A long-lost restrictive covenant is threatening Persimmon Homes’ plans for a plot of land near Cardiff.

Persimmon wants to build a pumping station near Pencoed House Estate. The pumping station will serve a major new housing development that Persimmon wants to build nearby.

But its neighbours, who run a wedding venue, Country Weddings (Cardiff), on the estate are seeking to block Persimmon’s plans by citing a restrictive covenant put in place in 1983, stating that no buildings can be build on the site without “prior consent from the vendor”.

And the vendor from 1983 is now dead.

This knotty legal problem has unsurprisingly resulted in litigation, with Persimmon asking a High Court judge for summary judgment striking out Country Weddings’ case.

At a hearing held in Bristol last week, Judge Paul Matthews, sitting as a High Court judge, was told that the actual restrictive covenant is currently lost.

“The restrictive covenant with which this case is concerned was included in a conveyance dated 8 November 1983 between Kenneth Johns as vendor and Eileen Edwards as purchaser,” he said in his ruling, handed down this week.

“Unusually, and most unfortunately, no copy of this conveyance has so far come to light. The parties have to date therefore relied on the version of the covenant itself reproduced in the charges section of the land register for the claimant’s land.”

And even if the document were to be found, lawyers for Persimmon say that Country Weddings can’t enforce it.

“The claimant challenges the defendant’s ability to enforce the covenant against building on the property without consent,” the judge said in his ruling.

“It says, first, that the defendant has not proved that the land it now owns and occupies (Pencoed House) is part of the land intended to be benefited by the covenant (stated to be Pencoed Farm).

“Secondly, it says that because Kenneth Johns has died, and it is no longer possible to obtain his consent, the covenant no longer has any effect in law.

“Thirdly, it says, without prejudice to its earlier contentions, that if the defendant is entitled to enforce the covenant it has asked the defendant for consent, but this has been unreasonably withheld.”

The case, the judge said, is one of construction. For example, does “the vendor” refer only to Johns, who is dead, or his successors?

Even so, “this is not a trial of the claim. It is an application for summary judgment,” he said.
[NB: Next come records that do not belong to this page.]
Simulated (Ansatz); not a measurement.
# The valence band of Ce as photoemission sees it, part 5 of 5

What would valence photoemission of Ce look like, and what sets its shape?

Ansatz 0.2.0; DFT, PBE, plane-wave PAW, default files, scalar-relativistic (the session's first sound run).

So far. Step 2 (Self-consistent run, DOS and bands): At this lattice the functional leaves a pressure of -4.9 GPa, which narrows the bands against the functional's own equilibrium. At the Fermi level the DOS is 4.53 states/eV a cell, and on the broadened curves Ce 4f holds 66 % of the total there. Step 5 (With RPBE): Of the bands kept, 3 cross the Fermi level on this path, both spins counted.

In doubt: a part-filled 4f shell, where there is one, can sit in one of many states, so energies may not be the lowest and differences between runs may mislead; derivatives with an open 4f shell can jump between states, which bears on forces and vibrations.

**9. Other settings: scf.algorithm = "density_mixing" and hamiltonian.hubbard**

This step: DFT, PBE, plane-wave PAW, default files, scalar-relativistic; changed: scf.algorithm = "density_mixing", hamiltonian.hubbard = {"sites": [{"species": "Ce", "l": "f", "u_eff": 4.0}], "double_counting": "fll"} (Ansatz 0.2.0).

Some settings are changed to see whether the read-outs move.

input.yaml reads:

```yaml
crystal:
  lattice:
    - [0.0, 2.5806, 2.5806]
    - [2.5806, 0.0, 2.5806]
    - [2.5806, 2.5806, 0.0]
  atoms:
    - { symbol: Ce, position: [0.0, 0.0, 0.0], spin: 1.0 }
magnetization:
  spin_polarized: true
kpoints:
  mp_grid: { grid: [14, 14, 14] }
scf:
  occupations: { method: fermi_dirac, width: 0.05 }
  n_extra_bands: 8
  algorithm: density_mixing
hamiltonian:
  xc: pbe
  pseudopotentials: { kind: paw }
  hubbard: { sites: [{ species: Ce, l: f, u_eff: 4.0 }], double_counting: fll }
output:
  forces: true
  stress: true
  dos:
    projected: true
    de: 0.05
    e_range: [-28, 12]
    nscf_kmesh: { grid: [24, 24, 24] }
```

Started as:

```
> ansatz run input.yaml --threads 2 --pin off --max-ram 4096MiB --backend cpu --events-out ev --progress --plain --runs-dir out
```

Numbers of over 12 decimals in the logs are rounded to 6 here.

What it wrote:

However, because of the lack of information, the judge said that he cannot strike out the claim, and therefore it can proceed to a full trial.

“Overall, I am simply not satisfied that I have all the information which I will need in order to construe this covenant in its context,” he said.

“I do not have the conveyance itself, and I have virtually no information about the factual matrix in which it was entered into. At least some of this information, as well as possibly a copy of the conveyance, or even just a draft, may become available by the time the matter goes to trial.”

He said he could dismiss the claim only “if the court is satisfied that it has all the information which it needs and that it will be in as good a position as the trial judge would be in due course.

“For the reasons which I have given above, I am not so satisfied, and accordingly dismiss this application.”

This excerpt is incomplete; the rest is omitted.